Are the Los Angeles Lakers tanking? Or are they simply caught between a rock and a hard place, AKA the ego of Kobe Bryant and the awful head coaching of Byron Scott?
It’s not that difficult to understand the losing (0-3 so far); the Lakers aren’t a very good team, and might be headed towards another season of trying to see what ends up at the other end of the draft lottery. But it’s difficult to comprehend why, when knowing their future will probably have more to do with Julius Randle, D’Angelo Russell and Jordan Clarkson, is Kobe Bryant getting so many minutes, touches and credit?

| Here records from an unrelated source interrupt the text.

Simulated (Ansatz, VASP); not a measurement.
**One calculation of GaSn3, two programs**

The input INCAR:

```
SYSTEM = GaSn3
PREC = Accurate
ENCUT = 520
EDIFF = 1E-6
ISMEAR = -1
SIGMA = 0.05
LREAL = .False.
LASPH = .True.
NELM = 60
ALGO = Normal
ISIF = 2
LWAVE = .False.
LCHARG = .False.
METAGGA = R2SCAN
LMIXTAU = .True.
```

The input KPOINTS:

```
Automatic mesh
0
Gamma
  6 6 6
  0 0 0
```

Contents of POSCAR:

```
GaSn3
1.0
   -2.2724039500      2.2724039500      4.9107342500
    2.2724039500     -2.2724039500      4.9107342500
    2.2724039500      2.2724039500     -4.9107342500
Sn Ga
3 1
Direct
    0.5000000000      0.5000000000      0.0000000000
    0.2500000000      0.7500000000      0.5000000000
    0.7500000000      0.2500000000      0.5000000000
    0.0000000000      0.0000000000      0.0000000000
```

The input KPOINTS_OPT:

You can’t expect Bryant to keep his own word. Despite talking about taking a step back and letting others take the final shots and over the game, Bryant remains defiant to the ailments of time and age. He leads the team in scoring with an impressive 17.3 points in 27.3 minutes per game, but is shooting just 31.4% from the field with an even more disastrous 20.7% from beyond the arc. Not that it’s stopping him from shooting, taking 17 shots per game (22.4 shots per 36 minutes) and attempting 9.7 three pointers per game. He has the 10th highest usage rating in the league. That’s not taking a step back.
The Lakers are better off without him on the court. There’s no small ball as promised by Scott, with Bryant playing 89% of the time as the shooting guard and only 9% of the time as the small forward. The Lakers are losing by 11.8 points per 100 possessions when he’s playing, and are worse off by 6.7 points per 100 possessions when he’s on the court compared to his time on the bench. Few players in the league can claim such a negative impact on their team as Bryant does.
The answer? Benching him. He doesn’t need to play 27 minutes a night. He’s not helping the Lakers win. Unless this is reverse psychology: Using Bryant on the floor to make sure the team doesn’t win, it makes no sense playing him this much. His legs are shot, which means he can’t pull up from long range and can’t last so long on the court before he destroyed everything for everyone around him. Bryant is turning into all the players he berated for so many years.
Bryant saying that he stinks or sucks doesn’t take the blame off of him. It’s just a way for him to try and shrug some of the deserved criticism he’s been getting. He can waive his five rings or tweet and Facebook about it all he wants. The bottom line is that the Lakers have been needing to move on for a very long time, and here they are, getting another glimpse at what they’ve become by keeping Bryant on the team and on the floor, while a clown runs them into the ground from the sidelines.